Illinois biometric privacy lawsuits against employers continue as proposed amendment stalls
 

Numerous biometric data privacy infringement cases continue to wind their ways through U.S. state courts, and are unlikely to stop soon, with proposed legislation that would have stemmed the tide in Illinois stalling at committee.

The proposed legislation would have ended the right of private action under Illinois’ Biometric Information Privacy Act (BIPA), which JD Supra reported would sound a “death knell” for the wave of class action suits under the statute. A procedural deadline of March 28, 2019 had been set for the committee’s report on SB2134, but was passed without action, which Sheppard Mullin Associate Shawn Fabian wrote in a blog post typically means the legislation will go no further.

Two previous attempts to amend BIPA have failed, and State Attorney General Kwame Raoul vowed to protect the legislation shortly after his election.

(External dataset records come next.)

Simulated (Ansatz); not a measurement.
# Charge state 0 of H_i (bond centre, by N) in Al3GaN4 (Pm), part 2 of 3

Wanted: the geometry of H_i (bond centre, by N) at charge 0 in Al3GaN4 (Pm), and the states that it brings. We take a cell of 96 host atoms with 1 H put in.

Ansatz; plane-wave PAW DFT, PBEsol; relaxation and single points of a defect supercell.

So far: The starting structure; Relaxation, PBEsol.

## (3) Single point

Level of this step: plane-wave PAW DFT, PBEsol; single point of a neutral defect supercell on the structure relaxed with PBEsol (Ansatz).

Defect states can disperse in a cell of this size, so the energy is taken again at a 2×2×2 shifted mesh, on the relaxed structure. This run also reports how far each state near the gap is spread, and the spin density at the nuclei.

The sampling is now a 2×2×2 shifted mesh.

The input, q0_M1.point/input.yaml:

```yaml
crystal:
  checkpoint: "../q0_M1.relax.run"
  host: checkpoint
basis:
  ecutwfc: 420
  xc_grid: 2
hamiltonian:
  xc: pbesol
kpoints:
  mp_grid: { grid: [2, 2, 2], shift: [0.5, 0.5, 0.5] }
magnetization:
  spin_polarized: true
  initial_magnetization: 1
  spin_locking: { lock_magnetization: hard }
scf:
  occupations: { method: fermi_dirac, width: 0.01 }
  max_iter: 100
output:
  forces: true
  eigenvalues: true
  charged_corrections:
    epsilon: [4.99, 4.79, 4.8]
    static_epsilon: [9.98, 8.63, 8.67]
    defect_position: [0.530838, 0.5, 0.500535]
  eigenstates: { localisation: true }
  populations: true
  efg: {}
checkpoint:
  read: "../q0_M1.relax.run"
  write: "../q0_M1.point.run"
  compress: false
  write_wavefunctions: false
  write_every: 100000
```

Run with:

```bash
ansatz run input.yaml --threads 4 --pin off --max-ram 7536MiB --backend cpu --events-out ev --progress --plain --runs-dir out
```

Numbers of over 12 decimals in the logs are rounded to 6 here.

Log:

Fabien suggests employers should ensure they have established a retention schedule and deletion procedure and followed all other statutory requirements of the Act.

Nearly 30 new BIPA suits have been filed so far in 2019, after the state’s Supreme Court clarified the “harm” criteria of the act in a landmark January decision.

A Daily Herald article by Ice Miller LLP Attorneys Reena Bajowala, Isaac Colunga and Martha Kohlstrand calls BIPA “a magnet for plaintiff’s attorneys” because of the stiff monetary compensation for violations.

“Companies that collect biometric data should immediately take steps to implement a BIPA compliance program,” the attorneys write.

A good compliance program ensures adherence to BIPA’s operational requirements, establishes a policy disclosing the purpose of the biometrics use, and obtains written release based on full disclosure.

BIPA cases roll on

Clothing retailer H&M is facing a potential class-action suit under BIPA for violating the requirements for its fingerprint biometric employee time and attendance system, The Fashion Law reports.

Former H&M employee Kenyetta Slater alleges that the system put employees at heightened risk of identity theft, and that it failed to meet its statutory requirements to create a publicly available written policy for employee data, and to obtain employee consent. Slater also alleges that the data was shared with a third party – the time and attendance system vendor.

H&M filed a motion to dismiss the complaint, claiming that it does acquire consent from employees, and that it does not store any biometric data itself.

Claims brought under BIPA are not disputes over wages and hours, and employees filing claims under the statute do not have to pursue them through arbitration, an Illinois appellate panel decided, according to Law360. The Four Seasons hotel chain had sought to have a class-action suit thrown out on grounds that its use of a biometric time and attendance system makes the dispute a “wage-and-hour” matter, and therefore subject to arbitration under a collective bargaining agreement. The appellate court ruled the complaint is a matter of privacy.

“In short, the act is a privacy rights law that applies inside and outside the workplace,” according to the panel decision. “Simply because an employer opts to use biometric data, like fingerprints, for timekeeping purposes does not transform a complaint into a wages or hours claim.”

Little Caesars, meanwhile, says a complainant in a proposed class action suit against it under BIPA consented multiple times to registering her fingerprint with the company, despite the compliant alleging that BIPA’s consent requirements were violated, Law360 reports.

Employee Nivea Lenoir filed the suit 13 days after going through a process that the company says includes opting in to the fingerprint biometric timekeeping system. The company also claims the suit is barred by exclusivity provisions in the Illinois Workers’ Compensation Act.

A suit brought against Shutterfly by a Florida resident has been dropped, meanwhile. MediaPost reports that a case brought in 2016 by Florida resident Alejandro Monroy, whose picture was allegedly uploaded to the service in Illinois and subsequently “tagged” with his name using biometrics, has been dropped without settlement.

Shutterfly had previously sought to have the case thrown out on the grounds that faceprints applied to photos do not qualify as biometrics captured from an individual. The reason the suit was dropped at this time is not publicly known.

Shutterfly did previously settle a separate BIPA suit in 2016.